The property must be kept in good repair. Nothing should be done to diminish the value of the property, and any renovation or construction work on the property must be done according to proper local zoning and building standards. The lending institution has the right under the mortgage to come in and inspect any construction projects that are underway, and if they are not finished in a timely fashion, to have the project completed and the cost put against the mortgage.
There should be no environmental contamination to the land involved, and the lending institution reserves the right to undertake testing for environmental contamination at the cost of the owner. If contamination is found, there can be an obligation on the owner to remedy that.
There are provisions that conducting illegal acts on the property (such as a marijuana grow operation or a meth lab) is a breach of the terms of the mortgage. There are also provisions requiring the owner of the property to comply with local bylaws and zoning restrictions.
There are usually prohibitions against parting with possession of the property by renting it out, or at the least, the requirement that the lending institution be informed if that happens, so that an assignment of rents to the lending institution might be made.
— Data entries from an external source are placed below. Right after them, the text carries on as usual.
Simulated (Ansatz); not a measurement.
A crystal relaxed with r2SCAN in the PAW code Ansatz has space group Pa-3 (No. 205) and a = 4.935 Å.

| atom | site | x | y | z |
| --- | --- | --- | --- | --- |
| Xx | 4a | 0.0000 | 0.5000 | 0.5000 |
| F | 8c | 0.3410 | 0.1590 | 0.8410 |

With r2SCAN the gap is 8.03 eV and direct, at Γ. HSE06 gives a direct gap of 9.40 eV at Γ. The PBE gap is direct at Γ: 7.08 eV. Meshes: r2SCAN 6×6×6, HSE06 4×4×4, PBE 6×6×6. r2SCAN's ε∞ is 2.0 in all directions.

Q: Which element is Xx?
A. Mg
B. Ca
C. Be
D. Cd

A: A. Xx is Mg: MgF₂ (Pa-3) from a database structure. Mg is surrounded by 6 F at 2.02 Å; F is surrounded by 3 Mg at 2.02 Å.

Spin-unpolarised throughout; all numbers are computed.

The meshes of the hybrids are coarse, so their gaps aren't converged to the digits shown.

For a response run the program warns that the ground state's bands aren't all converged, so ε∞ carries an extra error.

There is a requirement that the mortgage should be paid off from the proceeds of the sale. There is also language that prohibits the assumption of the mortgage by a potential purchaser unless the person is approved by the lending institution. This is important in a market where interest rates are low and are predicted to rise in the near future.
Assumptions of existing mortgages by potential buyers may become common in that situation, so remember that a buyer who wishes to assume a mortgage will have to be approved by the lending institution.
That should be one of the conditions listed in the offer to purchase.
Many of the provisions in a mortgage give rights to the lender that are never invoked, but it is important to know they are there.